Another coup in yet another West African country has taken place. On Wednesday, a military leader Dinis N’Tchama announced that “The High Military Command for the re-establishment of national and public order (has) decided to immediately depose the president of the republic, to suspend, until new orders, all of the institutions of the republic of Guinea-Bissau”.

The miltary also announced the arrest of president Umaro Sissoco Embaló, the suspension of the electoral process and the activities of media outlets, as well as closing all land, air and sea borders.

The coup in Guinea-Bissau comes just a few months after that of Madagascar, a former French colony. The difference with Guinea-Bissau’s case is that the country has had at least 19 coups or attempted coups with 5 of them being successful. The 2025 coup of Wednesday November 26 being the latest of these four.

Nigeria, Africa’s most populous country also had reports of a coup earlier this year, forcing President Bola Tinubu to fire some top military officials.

The coup in Guinea is the latest in a region which analysts have since 2020, dubbed “the Coup Belt” – a massive geographical area stretching from West, Central and East Africa where coups are common. Since 1990, the Coup Belt has seen 21 of the 27 coups that have taken place on the African continent.

As of November 2025, there are five West African countries under military rule. These are Burkina Faso

Guinea

Guinea-Bissau

Mali

Niger

Faso

The common denominator amongst the above countries is that they are all former colonies of France, except Bissau, exposing a growing disgruntlement with their elected leaders and often accusing the French of meddling in their politics. These countries often then turn to Russia for military and economic assistance, to the chagrin of the French.

What are the Comparisons Between Guinea-Bissau’s Military and Cameroon’s?

It is not hard to see the stark contrast between the Bissau military and the one in Cameroon. While the Guinea coup has so far been bloodless, post-electoral protests in Cameroon last October, turned violent when soldiers opened fire on protesters with live ammunition. A lady was killed in Garoua (or was it Maroua) while scores more were killed in Douala. The UN said about 48 people died.

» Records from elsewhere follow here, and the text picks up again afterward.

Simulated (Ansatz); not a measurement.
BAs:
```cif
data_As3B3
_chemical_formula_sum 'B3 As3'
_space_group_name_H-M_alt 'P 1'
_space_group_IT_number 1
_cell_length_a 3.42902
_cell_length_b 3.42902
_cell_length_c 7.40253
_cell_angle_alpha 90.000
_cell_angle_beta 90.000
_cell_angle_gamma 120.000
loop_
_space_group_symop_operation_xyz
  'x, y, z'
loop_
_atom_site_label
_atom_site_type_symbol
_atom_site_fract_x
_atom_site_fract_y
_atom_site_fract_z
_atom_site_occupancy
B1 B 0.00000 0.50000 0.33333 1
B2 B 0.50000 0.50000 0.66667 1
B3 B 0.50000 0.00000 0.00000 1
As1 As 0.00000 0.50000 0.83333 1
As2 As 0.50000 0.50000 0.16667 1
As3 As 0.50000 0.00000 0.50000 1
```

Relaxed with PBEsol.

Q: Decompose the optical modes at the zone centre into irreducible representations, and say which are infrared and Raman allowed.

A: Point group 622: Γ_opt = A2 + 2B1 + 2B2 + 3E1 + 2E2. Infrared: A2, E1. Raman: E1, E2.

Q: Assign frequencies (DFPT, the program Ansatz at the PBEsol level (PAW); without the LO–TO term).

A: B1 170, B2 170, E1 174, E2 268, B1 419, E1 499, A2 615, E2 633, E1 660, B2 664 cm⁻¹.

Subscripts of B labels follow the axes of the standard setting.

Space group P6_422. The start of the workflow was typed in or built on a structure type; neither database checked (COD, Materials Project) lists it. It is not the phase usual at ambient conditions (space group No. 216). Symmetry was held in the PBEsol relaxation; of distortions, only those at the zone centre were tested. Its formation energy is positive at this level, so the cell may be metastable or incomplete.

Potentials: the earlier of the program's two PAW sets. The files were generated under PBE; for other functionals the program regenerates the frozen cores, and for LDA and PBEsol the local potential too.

The similarities are also present: In Cameroon, like in Bissau, both opposition candidates all claimed victory before the official proclamation of results. While Biya did not explicitly claim victory in the October 12 polls in Cameroon, his Guinea-Bissau counterpart did – beginning a tug-of-war that is a likely contributory factor that precipitated Wednesday’s military take-over.

While there is no report of any deaths or casualties in the Guinea-Bissau coup, this could point to a pattern of entrenched military take-overs in the country where military take-overs have becoming all too common.

Paul Biya on the other hand as the world’s longest-ruling non-royal leader has mastered the art of staying in power by manipulating the electoral system and keeping the military loyal to him. This ensures that the likelihood of a coup, is greatly weakened.

The persistence of coups across Africa—particularly in former French colonies—reveals a continent experiencing a deep geopolitical recalibration. At the heart of the pattern is a crisis of legitimacy. Many of the affected countries have political systems that outwardly appear democratic but function as closed, elite-driven structures that exclude citizens from genuine participation. Elections are often marred by irregularities, courts lack independence, and opposition voices face repression. As trust in civilian leaders dissipates, military leaders have stepped into the vacuum, presenting themselves as corrective forces. Whether they ultimately deliver stability or worsen governance varies from country to country, but the trend signals a profound erosion of faith in democratic institutions and points to a struggle with African post-colonial states’ struggle with what democracy means. It exposes the insufficiency of democracy and its limitations, an issue I previously wrote about here on CNA. African states need to define for themselves what democracy means because with the rising number of coups, it is clear that democracy as we currently understand it, has failed to work for the average post-independence African state.

From Mali to Niger, Burkina Faso to now Guinea-Bissau, a shared thread is the rejection of French influence. Decades of economic and military partnerships with Paris have increasingly been seen by populations as unequal and self-serving. Perceptions are that France props up unpopular leaders or benefits disproportionately from resource extraction which in turn fuels resentment. Coups therefore become domestic political restarts and geopolitical statements—moves to break from an old order that many citizens believe has failed them.

Russia also takes advantage of these fragile political moments, positioning itself as an alternative partner through military support, security advisors and mining deals. For juntas seeking legitimacy and leverage, Moscow offers what Paris cannot: an immediate, transactional partnership without conditions tied to governance, democracy or human rights. This has intensified a new Cold War-like competition on the continent, with African countries becoming arenas for global power rivalry.

Yet, the wave of coups also exposes deeper socioeconomic frustrations—poverty, youth unemployment, insecurity, extremist violence. Without addressing these structural issues, neither military governments nor their civilian predecessors can claim long-term legitimacy. What this moment ultimately reveals is a continent at a crossroads: citizens are rejecting broken democratic processes, but the alternative—military rule—risks entrenching instability if genuine reforms do not follow.

Africa’s future trajectory will depend on whether states can rebuild trust between leaders and citizens, reform institutions, and craft foreign alliances that prioritize national interests rather than external agendas.